The Denver City Hotel makes your local Hooters look cosmopolitan. Coolgardie is located smack dab in the middle of Australia’s Goldfield region, so naturally many of the pub’s patrons are miners. You would expect it to be a ruckus place, but the rustic blokiness reaches highly problematic levels in Pete Gleeson’s documentary, Hotel Coolgardie, which screens during the 2017 Slamdance Film Festival.
After losing their money in Bali, Lina and Steph managed to make their way to first-world Australia. Signing on with an employment agency that specializes in short term provincial assignments, they agree to sign on as barmaids at the Denver City. There will not be a lot of distractions to spend the wages on in Coolgardie, so they ought to be able to save money relatively rapidly. However, they are not prepared for the inhospitable treatment they receive from the owner and they are rather taken aback by some of the customers. One in particular could be the live-action version of Barney from Moe’s Tavern on The Simpson’s. Of course, he has a hard crush on Lina.
It is safe to say the two Finns do not fit in well. Frankly, it really seems to be everyone’s fault. They never make much of an effort, but nobody really helps them either. Pretty much all they get from the locals are reprimands and drunken propositions. Regardless, there is no excuse for being a hostile employer.
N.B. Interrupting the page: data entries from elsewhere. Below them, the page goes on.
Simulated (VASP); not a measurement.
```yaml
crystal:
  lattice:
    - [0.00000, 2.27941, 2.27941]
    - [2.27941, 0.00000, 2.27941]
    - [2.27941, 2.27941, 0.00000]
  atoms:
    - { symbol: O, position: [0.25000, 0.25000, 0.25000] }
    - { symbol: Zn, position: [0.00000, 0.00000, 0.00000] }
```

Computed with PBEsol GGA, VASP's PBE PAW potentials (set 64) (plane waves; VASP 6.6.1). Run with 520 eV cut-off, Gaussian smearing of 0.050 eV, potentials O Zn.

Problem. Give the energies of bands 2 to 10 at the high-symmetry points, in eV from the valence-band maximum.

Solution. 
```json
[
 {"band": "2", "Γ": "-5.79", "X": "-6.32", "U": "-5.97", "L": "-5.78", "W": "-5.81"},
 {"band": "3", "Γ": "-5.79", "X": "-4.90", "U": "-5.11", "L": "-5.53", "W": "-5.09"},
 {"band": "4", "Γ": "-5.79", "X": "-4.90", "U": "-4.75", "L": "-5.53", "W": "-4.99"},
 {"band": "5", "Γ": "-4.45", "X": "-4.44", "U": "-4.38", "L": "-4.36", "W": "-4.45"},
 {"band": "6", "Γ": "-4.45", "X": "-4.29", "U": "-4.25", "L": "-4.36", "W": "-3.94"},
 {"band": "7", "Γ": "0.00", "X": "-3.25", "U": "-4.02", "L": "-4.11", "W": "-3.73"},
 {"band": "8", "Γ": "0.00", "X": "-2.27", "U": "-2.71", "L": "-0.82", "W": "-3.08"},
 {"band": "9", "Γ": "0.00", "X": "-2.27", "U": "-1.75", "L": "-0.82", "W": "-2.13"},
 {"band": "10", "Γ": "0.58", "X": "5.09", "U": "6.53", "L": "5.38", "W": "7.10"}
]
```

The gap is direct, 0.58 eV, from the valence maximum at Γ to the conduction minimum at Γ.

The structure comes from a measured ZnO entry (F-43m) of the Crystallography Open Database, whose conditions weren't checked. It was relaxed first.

Not surprisingly, the Goldfields tourism bureau has had a conniption fit over Gleeson’s film, but it is hard to imagine how any of his scenes could be taken out of context. Nor does he portray Coolgardie as monolithically troglodytic. The Finns rather take a shine to an old-timer known as “Canman,” who tragically died shortly after filming wrapped—and at least of the good old boys really seems like a decent chap, who they should have treated better.